The odds are against us. That is the bottom line in the latest IPCC report of the Intergovernmental Panel on Climate Change (IPCC) on global warming, the most comprehensive scientific report to date. Once again we are told that 2030 is the year of living dangerously — when humanity must cut greenhouse gas emissions in half, and then proceed to stop them altogether by 2050.
Otherwise, the planet faces all the climate catastrophes we’re already witnessing evolve. “The climate time bomb is ticking,” said the UN’s secretary-general. “The rate of temperature rise in the last half-century is the highest in 2,000 years. Concentrations of carbon dioxide are at their highest in at least two million years.”
The chances of holding global warming to 1.5 degrees Celsius (2.7 degrees Fahrenheit), which scientists tell us is the aim if we are to survive those catastrophes, are very small. The planet has already warmed to 1.1 degrees above pre-industrial levels, and every year we see heat records being set around the world.

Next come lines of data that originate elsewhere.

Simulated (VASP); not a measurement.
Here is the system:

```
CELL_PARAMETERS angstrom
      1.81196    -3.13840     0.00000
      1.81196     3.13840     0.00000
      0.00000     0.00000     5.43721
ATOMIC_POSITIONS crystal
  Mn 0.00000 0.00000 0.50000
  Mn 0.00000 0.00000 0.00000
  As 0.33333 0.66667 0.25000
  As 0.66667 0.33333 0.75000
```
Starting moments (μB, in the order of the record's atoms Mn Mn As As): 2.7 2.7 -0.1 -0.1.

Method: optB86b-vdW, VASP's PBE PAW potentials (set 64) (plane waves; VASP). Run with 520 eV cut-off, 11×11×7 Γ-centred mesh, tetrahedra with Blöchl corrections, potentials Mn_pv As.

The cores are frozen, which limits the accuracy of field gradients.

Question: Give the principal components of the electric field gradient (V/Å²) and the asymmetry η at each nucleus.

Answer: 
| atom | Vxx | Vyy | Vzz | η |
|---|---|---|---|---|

Another major part of the problem is national interests: Governments will violate their pledges on climate change whenever their economies need pumping up — such as China’s decision to permit 168 new coal-fired power plants to be built, or the U.S. decision to go ahead with the Willow oil drilling project in Alaska.
Then there is the refusal of populations, especially in the richest countries, to change their habits. We want more plastic packaging, more air conditioning, more access to food from far away, more oil and gas, more lumber from old forests, more water to combat the drought they helped create, more homes where they shouldn’t be built, and more government bailouts when things go wrong.